Learn · flying
What is acro mode?
Most camera drones balance themselves — let go of the sticks and they hover, like a bike with training wheels.
Acro mode takes the training wheels off. The drone only does what your thumbs say: tip, spin, flip — and it stays tipped until you tell it otherwise. That sounds scary, and for the first week it is. It's also why FPV pilots can dance through trees and flip through doorways: the drone never argues with them.
Acro (rate) mode means your sticks control how fast the drone rotates, not what angle it holds. Release the sticks and it keeps its current tilt — no self-leveling.
The practical version
- The three modes: Angle (self-levels, tilt is limited — beginner mode), Horizon (self-levels but allows flips — the worst of both, skip it), and Acro (full manual — the destination).
- Learn in a simulator first. Ten hours in a sim saves ten broken whoops; the muscle memory transfers almost perfectly to the models here — some even have exact sim counterparts (check "VelociDrone match" in the spec tables).

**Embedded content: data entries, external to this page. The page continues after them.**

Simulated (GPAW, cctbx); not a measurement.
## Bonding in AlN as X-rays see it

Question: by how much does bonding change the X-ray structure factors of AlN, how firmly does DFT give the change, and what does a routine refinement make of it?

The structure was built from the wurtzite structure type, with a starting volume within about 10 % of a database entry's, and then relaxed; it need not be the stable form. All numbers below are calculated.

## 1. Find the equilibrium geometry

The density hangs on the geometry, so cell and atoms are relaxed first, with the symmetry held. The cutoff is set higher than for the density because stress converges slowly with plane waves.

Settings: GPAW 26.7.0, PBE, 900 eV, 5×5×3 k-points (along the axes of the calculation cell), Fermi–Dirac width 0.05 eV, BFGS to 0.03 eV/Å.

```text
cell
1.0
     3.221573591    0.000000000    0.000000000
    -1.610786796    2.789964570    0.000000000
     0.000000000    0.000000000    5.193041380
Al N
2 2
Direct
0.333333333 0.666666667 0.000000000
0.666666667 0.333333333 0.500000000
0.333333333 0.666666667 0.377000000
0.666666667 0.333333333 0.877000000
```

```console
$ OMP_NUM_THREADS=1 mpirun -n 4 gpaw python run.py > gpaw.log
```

- Commit to acro early. Angle mode habits (let-go-to-recover) actively fight acro habits. Most coaches say: sim in acro from day one, fly the real whoop in acro from week one.
- Air mode (on by default on most BNFs) keeps the motors stabilizing even at zero throttle — it's what makes flips survivable.
- Rates are your dialect: center sensitivity for tracking, max rotation for snaps — and the discipline that matters is freezing them. Changing rates weekly resets your muscle memory to zero; pick sane mid rates and leave them for months.
- Throttle is the real skill. Roll/pitch/yaw get the glory, but altitude discipline through corners and flips — micro throttle management around hover on a whoop — is what separates clean laps from bouncing ones.
- Recovery hierarchy: vision → horizon reference → throttle catch. Practice deliberate disorientation (roll to random attitude, recover) in the sim until recovery is reflex, not reasoning.
- Whoop nuance: low mass means instant response and equally instant prop wash — smooth, small corrections beat big saves; the whoop rewards anticipation over reaction.
Acro mode is a rate controller: stick deflection commands angular velocity (deg/s per axis); the flight controller closes a PID loop between commanded rate and the gyro's measured rate, hundreds to thousands of times per second.
- Angle mode adds an outer loop: stick commands attitude, an attitude estimator (gyro + accelerometer fusion) computes error, and that feeds the same inner rate loop. The accelerometer is only needed for self-leveling — pure acro flies on gyro alone.
- Rate curves: Betaflight-style rates map stick position to commanded deg/s with adjustable center slope (RC rate), curvature (expo), and endpoint (super rate) — the pilot's control feel is literally this transfer function.
- Air mode maintains PID authority at zero throttle by allowing differential motor output around a floor — without it, chopping throttle mid-flip surrenders control.
- Why acro wins: a rate loop has no model of "level," so there's nothing to fight the pilot — the human becomes the outer loop, which is both the challenge and the ceiling-free skill curve.